We kicked off our Season for Nonviolence film series at the Gandhi Institute on Wednesday night, with Malik hosting a viewing and discussion of The Black Power Mixtape. In a succinct 1.5 hours, the film chronicles the birth, rise and dismantlement of the Black Power Movement between the mid-1960s and ‘70s.

While the Black Panthers, Student Nonviolent Coordinating Committee, Congress of Racial Equality and similar organizations pursued justice and equality via political and economic channels, the Black Arts Movement (BAM) developed as a spiritual, creative branch of the struggle. Through poetry and prose, visual arts, music and other creative mediums, artists probed Black America’s consciousness by expressing their unfiltered emotions and rawest experiences in their quest to survive and thrive in America. The sheer intensity and volume of creative output during this period was remarkable. Themes of self-determination, solidarity and the celebration of Black culture were prominently represented.

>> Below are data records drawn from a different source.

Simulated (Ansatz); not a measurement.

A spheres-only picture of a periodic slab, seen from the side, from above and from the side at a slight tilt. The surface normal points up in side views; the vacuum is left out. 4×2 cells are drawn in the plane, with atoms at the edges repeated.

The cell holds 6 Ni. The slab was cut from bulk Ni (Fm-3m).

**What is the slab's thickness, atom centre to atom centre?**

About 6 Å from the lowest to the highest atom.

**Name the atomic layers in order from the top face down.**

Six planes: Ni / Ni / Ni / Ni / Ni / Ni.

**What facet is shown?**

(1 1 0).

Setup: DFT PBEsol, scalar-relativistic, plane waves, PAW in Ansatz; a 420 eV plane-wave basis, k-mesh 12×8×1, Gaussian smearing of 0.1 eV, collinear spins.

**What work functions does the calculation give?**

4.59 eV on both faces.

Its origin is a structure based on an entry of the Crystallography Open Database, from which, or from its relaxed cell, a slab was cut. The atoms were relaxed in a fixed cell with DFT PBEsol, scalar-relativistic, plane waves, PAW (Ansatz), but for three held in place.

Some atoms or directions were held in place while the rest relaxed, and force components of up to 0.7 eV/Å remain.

As a Generation X born, bebop/soul/funk/Golden Era Hip Hop loving, child born to socially aware and involved parents, I yearn for a return to the honest, restless, urgent aesthetic that characterized so much of the BAM. Without getting into an extended comparison of today’s mainstream “Black” music and urban arts institutions with those of the BAM era, let it suffice to say that an enormous opportunity exists to turn on our urban youth to the potential power in their words, music, and art. Indeed, the delivery of spiritual, and emotional sustenance still undergirds any lasting grassroots movement for social change. Therefore, while song and dance are not a solution to the challenges posed by intergenerational poverty, political manipulation and educational malpractice, the ability to affirmatively frame the struggle to overcome those impediments to human dignity in uplifting, visceral, artistic expression is a tactic that we as a society cannot afford to lose to history.

I am making it my business to orient myself within the current paradigm of urban artistic expression, to identify the redemptive elements and to trace and emphasize the connections to the art that serves as my (artistic) frame of reference and informs my worldview. The motto “each one teach one” resonates with me, and I aim to do exactly that as my awareness expands. To that end, I welcome feedback and suggestions about contemporary art that empowers and stimulates activism.